Those certainly don’t include all the possible special needs a student could have, but it’s a start. This is the reality in which we do ministry. (And, if your ministry doesn’t include any students with special needs, then please let these statistics open your eyes to the mission field that exists within your community!)
So what can you do? Is this an opportunity or an inconvenience?
Well, let’s consider the benefits you and your ministry can gain from welcoming students with special needs. You’ll get to…
1) Partner with parents more effectively. In student ministry, we ought to be partnering with every parent, but it shifts from “ought to be partnering” to “must partner” with the parents of students with special needs. If a student has a disability, it is harder for parents to drop off the child and then bolt. They’ll probably want to talk to you. And that’s a very good thing!
2) Practice confidentiality. Most students don’t want to be different from everyone else, or if they do, they want to define the difference. A streak of color in their hair? Good different. A seat in special education? Not the sort of different they usually want shared with their friends.
3) Learn humility. I have my master’s degree in special education, but that doesn’t give me the advantage in special needs ministry that you might expect. I learn from each of our students with special needs and their families, because they can teach me far more about their disabilities and challenges than any textbook or website ever could. Realizing you don’t know it all and having to learn from others? That’s an opportunity to develop humility.
4) Adjust your teaching to benefit all students. Common modifications for students with special needs include limiting distractions, adding multi-sensory elements (visuals, audio, movement, touch), and breaking content into chunks and reviewing after each one. Every time I’ve made accommodations for students with disabilities, they have also helped non-disabled students. Seriously, what middle school boy wouldn’t benefit from fewer distractions?
5) Include all parts of the body of Christ. Ministering to and with students with disabilities shows that, in the words of 1 Corinthians 12:24-25, “God has so composed the body, giving greater honor to the part that lacked it, that there may be no division in the body, but that the members may have the same care for one another.” It’s our sin that bestows honor on some while rejecting others; it’s God who can bring unity where we – both in the church and outside of it – have created division.

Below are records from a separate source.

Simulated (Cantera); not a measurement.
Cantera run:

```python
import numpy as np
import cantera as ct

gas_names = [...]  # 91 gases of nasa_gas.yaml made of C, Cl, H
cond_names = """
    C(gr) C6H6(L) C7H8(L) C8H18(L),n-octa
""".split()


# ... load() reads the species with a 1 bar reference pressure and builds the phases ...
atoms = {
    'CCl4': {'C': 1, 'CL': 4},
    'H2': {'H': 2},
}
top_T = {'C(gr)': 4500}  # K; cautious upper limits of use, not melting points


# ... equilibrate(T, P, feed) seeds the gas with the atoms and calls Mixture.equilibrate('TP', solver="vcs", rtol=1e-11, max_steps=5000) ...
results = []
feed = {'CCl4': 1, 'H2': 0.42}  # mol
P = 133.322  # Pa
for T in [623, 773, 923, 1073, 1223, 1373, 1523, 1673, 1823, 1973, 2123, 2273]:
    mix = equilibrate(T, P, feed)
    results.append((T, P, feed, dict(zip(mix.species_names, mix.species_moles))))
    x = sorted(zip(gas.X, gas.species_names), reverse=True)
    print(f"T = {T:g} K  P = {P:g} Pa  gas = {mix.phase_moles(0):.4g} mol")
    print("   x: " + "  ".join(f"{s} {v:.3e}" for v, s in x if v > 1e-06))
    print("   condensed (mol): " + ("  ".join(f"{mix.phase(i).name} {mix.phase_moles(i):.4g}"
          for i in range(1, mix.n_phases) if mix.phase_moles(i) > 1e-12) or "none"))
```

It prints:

And the number one benefit? Welcoming individuals with disabilities into our student ministries and every other aspect of the church is about the Gospel. When we share the Gospel with all students, including those with disabilities, it changes us and it changes them. It can change a generation.
Is it always easy to include students with special needs in your ministry? No. Is it an unequivocal display of the works of God (John 9:3; Psalm 78:7) and the value of all life? Yes.
It’s an opportunity, not an inconvenience.